Terrorists carrying Fajr missile
Terrorists carrying Fajr missileIsrael News Photo: The Israel Project

Iran has begun an internal probe to examine why the Gaza-based Hamas terrorist organization failed with its numerous rocket barrages to destroy southern Israeli communities or wound more IDF soldiers during Operation Cast Lead.

The Islamic Republic, which has underwritten the cost of training and arming most of Gaza's terrorists, announced plans to ship long-range Fajr missiles into the region to resupply Hamas's depleted arsenal.

If fired from Gaza, Fajr missiles, with a range of 70 kilometers (43 miles), would be capable of reaching Tel Aviv and elsewhere in the Gush Dan central region.

According to intelligence sources, Tehran has already begun the process of building a new supply line to replenish depleted stocks of missiles and other materiel for Gaza terrorists.

However, it will be much harder for Hamas to "import" Iranian-produced Fajr missiles, since they are much larger than the long-range Grad rockets they have used to attack southern Israel until now.

The Fajr missile measures 10 meters (33 feet) in length, as opposed to the 2-meter (6.56-ft) Grad rocket. Short-range, locally-manufactured Kassam rockets are even smaller, although they create just as much damage within their 10-kilometer (6 miles) range of attack.

According to the IDF, soldiers have destroyed more than 80 percent of the smuggling tunnels under the Philadelphi Corridor that runs the length of Gaza's border with Egypt.

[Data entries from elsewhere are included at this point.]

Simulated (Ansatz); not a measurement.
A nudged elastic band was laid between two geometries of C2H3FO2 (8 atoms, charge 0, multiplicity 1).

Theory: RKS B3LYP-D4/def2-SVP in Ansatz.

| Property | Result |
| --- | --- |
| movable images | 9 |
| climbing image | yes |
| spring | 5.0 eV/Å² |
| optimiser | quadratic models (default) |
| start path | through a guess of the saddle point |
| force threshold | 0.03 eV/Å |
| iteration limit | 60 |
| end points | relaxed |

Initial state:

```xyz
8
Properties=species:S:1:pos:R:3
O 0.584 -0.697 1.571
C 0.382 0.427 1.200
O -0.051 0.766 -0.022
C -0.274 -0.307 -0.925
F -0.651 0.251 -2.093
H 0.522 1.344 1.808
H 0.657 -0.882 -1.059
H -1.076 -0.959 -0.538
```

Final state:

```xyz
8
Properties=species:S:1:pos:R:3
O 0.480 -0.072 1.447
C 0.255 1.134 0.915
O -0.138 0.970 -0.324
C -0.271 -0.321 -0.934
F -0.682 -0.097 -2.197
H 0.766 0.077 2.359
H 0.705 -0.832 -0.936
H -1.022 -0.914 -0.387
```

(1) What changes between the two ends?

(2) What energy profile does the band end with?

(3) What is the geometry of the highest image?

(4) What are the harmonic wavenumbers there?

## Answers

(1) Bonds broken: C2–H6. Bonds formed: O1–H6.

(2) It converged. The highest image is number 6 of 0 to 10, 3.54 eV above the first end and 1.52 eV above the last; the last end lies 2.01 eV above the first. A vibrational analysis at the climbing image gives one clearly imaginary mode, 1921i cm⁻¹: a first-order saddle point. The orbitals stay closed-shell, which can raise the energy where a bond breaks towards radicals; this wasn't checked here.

Hamas currently is left with less than 1,000 of the 3,000 rockets and missiles it had at the start of Operation Cast Lead, a supply it is trying to replenish through smuggling by sea routes as well as through those tunnels that still remain undamaged.

The terrorist group fired more than 600 of the rockets at southern Israel during the course of the military campaign, and the IDF destroyed an additional 1,200. However, there are still several dozen Grad-type Katyusha rockets left in the Hamas arsenal, said intelligence sources, in addition to the hundreds of other shorter-range rockets that are easily manufactured within Gaza's borders.

Government officials have said that smuggling of arms by Hamas into Gaza would be reason enough to resume military operations against terrorist groups in the region.